# Probability Distribution of 6-Sided Die

• Apr 2nd 2009, 09:53 PM
toop
Probability Distribution of 6-Sided Die
A 6-sided die is weighted so that 1,2, and 3 show up equally likely, 4, 5, 6 show up equally likely, and 4 shows up twice as often as 1.

a. Find the probability distribution for when this die is rolled.

b. What is the probability that, when this die is rolled, that an even number shows up? What is the probability that a prime number (2, 3, 5) shows up?
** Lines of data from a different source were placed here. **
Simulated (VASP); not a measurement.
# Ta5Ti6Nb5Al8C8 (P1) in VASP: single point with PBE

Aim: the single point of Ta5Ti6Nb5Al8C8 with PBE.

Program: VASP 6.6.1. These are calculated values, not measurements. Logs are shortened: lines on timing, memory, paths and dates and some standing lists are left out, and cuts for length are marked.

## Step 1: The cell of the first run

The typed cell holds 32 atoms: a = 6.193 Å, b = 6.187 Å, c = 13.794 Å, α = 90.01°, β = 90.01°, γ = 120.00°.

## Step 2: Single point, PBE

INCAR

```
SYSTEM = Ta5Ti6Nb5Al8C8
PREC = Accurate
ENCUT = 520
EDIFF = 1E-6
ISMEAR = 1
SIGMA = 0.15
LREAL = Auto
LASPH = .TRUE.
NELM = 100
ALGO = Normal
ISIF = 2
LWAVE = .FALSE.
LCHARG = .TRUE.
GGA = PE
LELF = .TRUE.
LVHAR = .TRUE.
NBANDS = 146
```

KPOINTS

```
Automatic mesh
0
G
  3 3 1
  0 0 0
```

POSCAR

a. 1, 2, 3, 5, and 6 have the probability of 1/6 ... and 4 = 1/3
b. Probability an even number is rolled = 1/2 ... Odd number = 2/3

I'm taking a complete shot in the dark at this so any help would be appreciated. Is there any specific formula I should be using?
• Apr 2nd 2009, 10:37 PM
Moo
Hello,
Quote:

Originally Posted by toop
A 6-sided die is weighted so that 1,2, and 3 show up equally likely, 4, 5, 6 show up equally likely, and 4 shows up twice as often as 1.

a. Find the probability distribution for when this die is rolled.

b. What is the probability that, when this die is rolled, that an even number shows up? What is the probability that a prime number (2, 3, 5) shows up?

a. 1, 2, 3, 5, and 6 have the probability of 1/6 ... and 4 = 1/3

Good attempt, but that's... not the solution...

You should remember that the sum of probabilities must be 1. And $\displaystyle 5 \cdot \frac 16+\frac 13=\frac 76 \neq 1$

In order to solve that, let a be the probability for 1.
We know that 1,2,3 show up equally, that is to say with the probability a.
We know that 4 shows up twice as often as 1, that is to say with the probability 2a.
We know that 4,5,6 show up equally, that is to say with the probability 2a.

Now the sum of probabilities is :
$\displaystyle a+a+a+2a+2a+2a=9a$
And we know that this sum must be 1. So what is the value of a ? :)

Quote:

b. Probability an even number is rolled = 1/2 ... Odd number = 2/3

I'm taking a complete shot in the dark at this so any help would be appreciated. Is there any specific formula I should be using?
Now, with these new values, you can try this 2nd question successfully (Nod)
I see that you had the correct reasoning for finding 1/2 and 2/3.
Again, since "getting an even number" and "getting an odd number" are complementary, the sum of their probability should be 1.

Does this help ?
• Apr 2nd 2009, 10:58 PM
toop
Ah, thank you very much. I had a feeling it needed to equal 1, but couldn't figure out how.

Anyways, what I have now is...

1, 2, 3 = 1/9
4, 5, 6 = 2/9

Even # = 6/9 = 2/3
Odd # = 4/9
• Apr 2nd 2009, 11:03 PM
Moo
Quote:

Originally Posted by toop
Ah, thank you very much. I had a feeling it needed to equal 1, but couldn't figure out how.

Anyways, what I have now is...

1, 2, 3 = 1/9
4, 5, 6 = 2/9

Even # = 6/9 = 2/3
Odd # = 4/9

4/9+6/9 is not 1!

even # : {2,4,6}. You want the probability of getting 2,4 or 6. Since these are disjoint events, the probability of getting one or another is the sum of the probabilities. 1/9+2/9+2/9=...

And then you're asked for prime numbers, {2,3,5}. Same reasoning here :
$\displaystyle \mathbb{P}(X=2 \text{ or } X=3 \text{ or } X=5)=\mathbb{P}(X=2)+\mathbb{P}(X=3)+\mathbb{P}(X= 5)$
• Apr 2nd 2009, 11:06 PM
toop
Oops!

I meant:

evens = 5/9
odds = 4/9
• Apr 2nd 2009, 11:07 PM
Moo
Quote:

Originally Posted by toop
Oops!

I meant:

evens = 5/9
odds = 4/9

that's better ! (Clapping)
• Apr 2nd 2009, 11:12 PM
toop
Haha. Thanks a lot.

I even double checked my first outcome and tried to make sure I didn't make any little mistakes...I guess better to mess up now than on the exam.